Monitoring Node.js Apps with Prometheus and Grafana

Monitoring Node.js Apps with Prometheus and Grafana

After flying blind in production one too many times, I set up Prometheus and Grafana for our Node.js services. It took some trial and error. Here's what the setup actually looks like once it's working.

Here's a fun story. Last year we deployed a Node.js service that passed every test, ran great in staging, and promptly ate 2GB of memory in production over the course of six hours. Nobody noticed until the OOM killer took it out at 3am. No alerts, no dashboards, nothing. Just a PagerDuty call from our infra team asking why the container kept restarting.

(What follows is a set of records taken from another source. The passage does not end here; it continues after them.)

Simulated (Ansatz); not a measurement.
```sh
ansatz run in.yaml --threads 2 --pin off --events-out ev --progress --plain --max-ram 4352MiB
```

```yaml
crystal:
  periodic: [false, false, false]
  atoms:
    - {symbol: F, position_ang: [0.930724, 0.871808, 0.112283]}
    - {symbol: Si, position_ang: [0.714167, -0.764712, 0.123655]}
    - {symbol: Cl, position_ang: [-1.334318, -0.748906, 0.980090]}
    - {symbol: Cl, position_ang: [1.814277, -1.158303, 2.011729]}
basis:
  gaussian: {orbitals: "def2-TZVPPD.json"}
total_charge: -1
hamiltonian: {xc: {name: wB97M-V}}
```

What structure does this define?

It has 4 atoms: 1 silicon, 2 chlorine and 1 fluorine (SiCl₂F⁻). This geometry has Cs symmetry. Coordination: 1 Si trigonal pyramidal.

That's what "running without monitoring" actually looks like. Not some hypothetical risk -- a real, middle-of-the-night incident that could have been caught with a single memory gauge and a threshold alert. If you're running Node.js in production without Prometheus and Grafana (or something equivalent), you're not being brave. You're being reckless.

So let's fix that. I'm going to walk you through the entire setup -- from instrumenting your Node.js app, to configuring Prometheus scraping, to building Grafana dashboards that actually tell you something useful, to alert rules that will save your sleep.

Why Prometheus and Grafana (And Not Something Else)

There are a lot of monitoring options out there. Datadog, New Relic, AWS CloudWatch, Elastic APM. They're all fine. But Prometheus + Grafana has become the default open-source monitoring stack for good reason:

  • Pull-based architecture. Your app exposes a /metrics endpoint. Prometheus scrapes it. Your app doesn't need to know where Prometheus lives, doesn't need outbound network access, and doesn't need to handle failed pushes. This is a genuinely better model for most setups.
  • It's free. Not "free tier with gotchas" free. Actually free. This matters a lot when you're shipping 50 microservices and Datadog wants to charge you per host per month.
  • PromQL is powerful. Once you learn it, you can answer questions like "what's my p99 latency for POST requests to /api/orders, broken down by status code, over the last hour?" in a single query.
  • Kubernetes-native. If you're on k8s, Prometheus service discovery just works. Annotate your pod, and it starts getting scraped automatically.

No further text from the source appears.